Earth Day (22 April) was a moment for world leaders and campaigners alike to reflect on the road to COP26. The biggest climate event since the Paris Agreement of 2015, the summit will take place in Glasgow in November and will (it is hoped) see governments make newly ambitious commitments to interim emissions reductions bending the trajectory of global temperature rises closer to 2 degrees and, ideally, 1.5 degrees.
It is, then, a good moment to reflect on China’s climate policies. The rising superpower is responsible for almost a third of all global greenhouse gas emissions (twice as much as the US, the second-largest emitter) and about half of all coal burned. Last year Xi Jinping committed it to falling emissions before 2030 and net-zero by 2060. Yet for now Beijing is alarmingly vague on how it plans to make progress in the immediate future. At the international climate summit hosted by Joe Biden this week, Xi said China would only begin to phase out its coal use in 2026.
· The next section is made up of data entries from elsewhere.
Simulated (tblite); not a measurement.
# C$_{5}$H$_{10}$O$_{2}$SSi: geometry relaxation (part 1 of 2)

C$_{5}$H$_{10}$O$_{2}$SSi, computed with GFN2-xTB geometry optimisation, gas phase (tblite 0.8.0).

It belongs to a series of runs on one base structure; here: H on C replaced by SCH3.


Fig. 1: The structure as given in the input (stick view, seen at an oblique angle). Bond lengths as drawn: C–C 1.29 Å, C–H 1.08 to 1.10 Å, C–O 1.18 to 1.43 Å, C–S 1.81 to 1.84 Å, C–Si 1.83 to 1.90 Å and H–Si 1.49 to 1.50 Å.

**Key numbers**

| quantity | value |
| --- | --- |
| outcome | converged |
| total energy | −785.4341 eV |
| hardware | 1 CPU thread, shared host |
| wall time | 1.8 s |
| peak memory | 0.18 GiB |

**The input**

Western governments want China to do more, quicker; for example, move its deadline for falling emissions forward from 2030 to 2025. But they seem divided on the best way to do so. Some, most notably Germany, France and much of the EU leadership, tend to the view that deepening economic engagement and sometimes keeping quiet about awkward subjects such as human rights can help coax China into going green faster. Others, most notably the US and to some extent the UK and Japan, tend to see less of a trade-off between geopolitical toughness and climate cooperation.
Recent weeks have illustrated the distinct approaches. Take last Friday, 16 April. John Kerry, the White House climate envoy who had said that “none of those [geopolitical] issues will be traded for anything that has to do with climate”, was in China talking emissions. Back in Washington, Joe Biden was talking Chinese naval aggression, Xinjiang and Taiwan with Japan’s prime minister Yoshihide Suga. On the same day, Emmanuel Macron and Angela Merkel held a video conference with Xi Jinping to discuss climate issues in which human rights – to judge by the readouts and the approving write-ups in the Chinese state media – barely came up and recent Chinese sanctions on European diplomats and politicians were not mentioned at all.
There is overlap between the two approaches. The US and the EU both agree that climate issues should be cordoned off from wider geopolitical issues in talks with China. But where some major EU leaders and officials ultimately believe that climate cooperation requires a degree of détente and diplomatic tongue-biting, the US and its fellow travellers broadly do not.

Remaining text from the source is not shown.